Re: [PATCH] cxl/port: Disable decoder setup for endpoints in RCD mode

From: Dan Williams
Date: Tue Feb 14 2023 - 17:29:10 EST


Robert Richter wrote:
> Dan,
>
> On 09.02.23 09:07:18, Dan Williams wrote:
> > Robert Richter wrote:
> > > In RCD mode the HDM decoder capability is optional for endpoints and
> > > may not exist. The HDM range registers are used instead. Since the
> > > driver relies on the existence of an HDM decoder capability, its
> > > absence will cause the initialization of a memory card to fail.
> > >
> > > Moreover, the driver also tries to enable or reuse enabled memory
> > > ranges. In the worst case this may lead to a system hang due to
> > > disabling system memory that was previously provided and setup by
> > > system firmware.
> > >
> > > To solve the issues described, disable decoder setup for RCD endpoints
> > > and instead rely exclusively on system firmware to enable those memory
> > > ranges. Decoders are used by the kernel to setup and configure CXL
> > > memory regions, esp. to enable and disable them. Since Hot-plug is not
> > > supported for devices in RCD mode, the ability to disable that memory
> > > by the kernel using a decoder is not a necessarily requirement,
> > > decoders are not needed then.
> > >
> > > Fixes: 34e37b4c432c ("cxl/port: Enable HDM Capability after validating DVSEC Ranges")
> > > Signed-off-by: Robert Richter <rrichter@xxxxxxx>
> >
> > Does Dave's series address this problem?
> >
> > https://lore.kernel.org/linux-cxl/167588394236.1155956.8466475582138210344.stgit@djiang5-mobl3.local/
> >
> > ...that is arranging for the driver to carry-on in the absence of the
> > HDM Decoder Capability.
>
> it might only solve the missing hdm decoder capability. I need to take
> a closer look if that also solves a system hang I was debugging which
> is caused by clearing the memory disable bit in the hdm dvsec range
> register. So the best would be to use this patch now to fix decoder
> initialization in RCD mode and then have Dave's patches on top. I am
> going to test the series too.

My concern with this patch is that it skips HDM decoder enumeration
entirely in RCD mode. The CXL cards I have seen are CXL 1.1+ and do
export the HDM decoder capability.

The driver turns off mem_enable in a few scenarios, one of them indeed
looks buggy, but does not seem to be the one you addressed. The driver
should only disable mem if it was also the agent that enabled mem, but
looks like it does not always do that.

Can you confirm if this fixes this issue?

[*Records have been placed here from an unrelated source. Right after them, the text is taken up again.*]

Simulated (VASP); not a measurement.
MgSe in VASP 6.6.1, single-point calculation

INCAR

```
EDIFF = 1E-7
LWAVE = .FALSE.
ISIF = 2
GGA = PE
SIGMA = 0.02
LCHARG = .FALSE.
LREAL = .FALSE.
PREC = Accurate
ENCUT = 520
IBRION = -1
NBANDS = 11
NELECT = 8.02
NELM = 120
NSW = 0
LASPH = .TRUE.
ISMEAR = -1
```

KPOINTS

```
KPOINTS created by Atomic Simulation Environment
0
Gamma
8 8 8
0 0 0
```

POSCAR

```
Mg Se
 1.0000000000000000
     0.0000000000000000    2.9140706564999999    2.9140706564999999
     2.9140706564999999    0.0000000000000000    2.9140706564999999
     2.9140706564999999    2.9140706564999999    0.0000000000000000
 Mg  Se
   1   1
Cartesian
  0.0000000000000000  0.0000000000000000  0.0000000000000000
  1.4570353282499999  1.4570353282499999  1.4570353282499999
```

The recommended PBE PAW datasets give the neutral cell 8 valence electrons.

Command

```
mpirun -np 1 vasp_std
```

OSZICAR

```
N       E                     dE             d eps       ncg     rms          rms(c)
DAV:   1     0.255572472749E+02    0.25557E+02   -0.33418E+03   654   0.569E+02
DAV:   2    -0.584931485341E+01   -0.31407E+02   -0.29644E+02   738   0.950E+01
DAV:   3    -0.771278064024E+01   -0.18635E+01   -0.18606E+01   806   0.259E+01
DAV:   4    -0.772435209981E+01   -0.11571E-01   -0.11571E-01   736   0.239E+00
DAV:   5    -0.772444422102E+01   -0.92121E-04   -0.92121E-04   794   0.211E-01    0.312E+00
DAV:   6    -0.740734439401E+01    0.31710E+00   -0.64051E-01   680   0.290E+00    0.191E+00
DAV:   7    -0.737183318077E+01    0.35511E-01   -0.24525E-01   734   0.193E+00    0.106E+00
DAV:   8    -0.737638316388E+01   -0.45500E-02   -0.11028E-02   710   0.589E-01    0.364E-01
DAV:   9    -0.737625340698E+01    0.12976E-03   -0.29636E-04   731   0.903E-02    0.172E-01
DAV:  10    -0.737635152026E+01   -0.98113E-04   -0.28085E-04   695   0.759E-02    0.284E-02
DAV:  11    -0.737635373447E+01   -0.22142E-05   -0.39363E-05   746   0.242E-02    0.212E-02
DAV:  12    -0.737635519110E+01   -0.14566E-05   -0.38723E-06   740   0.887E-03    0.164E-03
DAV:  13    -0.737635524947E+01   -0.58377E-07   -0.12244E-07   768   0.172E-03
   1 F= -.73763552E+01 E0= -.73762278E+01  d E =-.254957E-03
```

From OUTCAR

diff --git a/drivers/cxl/core/pci.c b/drivers/cxl/core/pci.c
index c18ed1bbb54d..2db3b5cf41e9 100644
--- a/drivers/cxl/core/pci.c
+++ b/drivers/cxl/core/pci.c
@@ -385,7 +385,8 @@ int cxl_hdm_decode_init(struct cxl_dev_state *cxlds, struct cxl_hdm *cxlhdm,
* If the HDM Decoder Capability is already enabled then assume
* that some other agent like platform firmware set it up.
*/
- if (global_ctrl & CXL_HDM_DECODER_ENABLE || (!hdm && info->mem_enabled))
+ if (!info->mem_enabled &&
+ (global_ctrl & CXL_HDM_DECODER_ENABLE || !hdm))
return devm_cxl_enable_mem(&port->dev, cxlds);
else if (!hdm)
return -ENODEV;

Otherwise can you confirm if the platform provides a CFMWS window that
matches the range-register programming? If this is the problem then I
think this needs a platform quirk to workaround a BIOS that violates
kernel expectations.